We would expect that prices and costs would move in parallel: decreases in prices likely imply decreases in costs. We can observe prices; but costs are more difficult to observe. They can be observed only indirectly: by examining returns on equity as well as prices. If returns stay constant, costs and prices move together; if returns fall but prices stay the same, then costs must be rising—though the cost of capital may be falling—and vice versa. We would expect liberalization to reduce overall returns to capital in the electricity sector; but it is possible that the profit-maximizing firms are good at price discriminating across their customer base, or at bargaining with their suppliers.

Jamasb and Pollitt (2005) produced some early evidence of falling returns in the electricity sector following liberalization, as well as falling costs. More recent studies that examine returns find mixed evidence of any change in underlying profitability.

Mergers in the electricity sector have created more value for European acquirers over the period 1998–2013 (Kishimoto et al. 2017). This would seem to indicate that the benefits of the single market are being brought about by the takeover of inefficient domestic firms by more efficient firms, and is consistent with the ability of mergers to create larger firms with greater economies of scale and scope. OECD (2016, chapter 5) shows a declining trend in clean energy returns on equity (relative to the cost of equity) in Europe over the period 2004–2015; this might be indicative of tougher conditions for renewables procurement—though this is not necessarily directly related to liberalization.

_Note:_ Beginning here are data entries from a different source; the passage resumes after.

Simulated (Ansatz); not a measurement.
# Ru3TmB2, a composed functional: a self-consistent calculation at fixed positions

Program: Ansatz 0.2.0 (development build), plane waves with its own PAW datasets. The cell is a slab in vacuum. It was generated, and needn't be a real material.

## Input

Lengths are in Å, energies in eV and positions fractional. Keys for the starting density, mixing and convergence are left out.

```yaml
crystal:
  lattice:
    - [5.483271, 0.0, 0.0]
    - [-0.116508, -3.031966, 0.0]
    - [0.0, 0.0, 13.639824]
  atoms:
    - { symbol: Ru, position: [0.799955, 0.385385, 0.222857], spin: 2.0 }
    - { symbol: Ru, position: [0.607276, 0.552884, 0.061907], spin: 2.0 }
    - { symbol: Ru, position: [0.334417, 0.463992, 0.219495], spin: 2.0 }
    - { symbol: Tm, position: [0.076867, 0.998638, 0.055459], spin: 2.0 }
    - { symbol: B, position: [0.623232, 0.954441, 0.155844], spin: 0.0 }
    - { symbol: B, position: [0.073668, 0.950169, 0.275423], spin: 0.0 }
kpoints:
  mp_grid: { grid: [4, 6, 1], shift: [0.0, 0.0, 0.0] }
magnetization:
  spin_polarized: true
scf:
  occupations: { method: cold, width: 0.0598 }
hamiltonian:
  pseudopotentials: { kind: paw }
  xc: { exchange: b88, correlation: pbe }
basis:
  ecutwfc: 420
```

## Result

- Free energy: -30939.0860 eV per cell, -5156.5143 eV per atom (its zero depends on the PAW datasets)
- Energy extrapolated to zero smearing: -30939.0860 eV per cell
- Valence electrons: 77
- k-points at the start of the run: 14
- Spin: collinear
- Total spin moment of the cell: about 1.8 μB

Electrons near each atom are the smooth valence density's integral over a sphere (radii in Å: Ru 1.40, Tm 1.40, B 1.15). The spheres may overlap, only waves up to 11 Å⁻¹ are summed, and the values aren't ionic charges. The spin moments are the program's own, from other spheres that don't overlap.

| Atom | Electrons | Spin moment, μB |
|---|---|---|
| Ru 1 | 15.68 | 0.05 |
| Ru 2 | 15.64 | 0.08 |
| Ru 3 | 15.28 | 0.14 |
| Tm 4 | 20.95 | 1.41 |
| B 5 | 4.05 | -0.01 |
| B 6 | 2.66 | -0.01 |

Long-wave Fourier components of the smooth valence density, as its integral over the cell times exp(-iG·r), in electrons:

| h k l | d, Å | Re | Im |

Tulloch et al. (2018) find declining returns for European electricity and gas utilities over the period 1996–2013, with a larger effect from the 2003 directives. They suggest that their results are consistent with evidence that the markets are becoming more competitive, albeit with some offsetting increase in risk. CEER (2017) find continuing wide variation in the target rates of return (WACC) used in electricity distribution and transmission, indicating a lack of standardization of network investment risks across Europe.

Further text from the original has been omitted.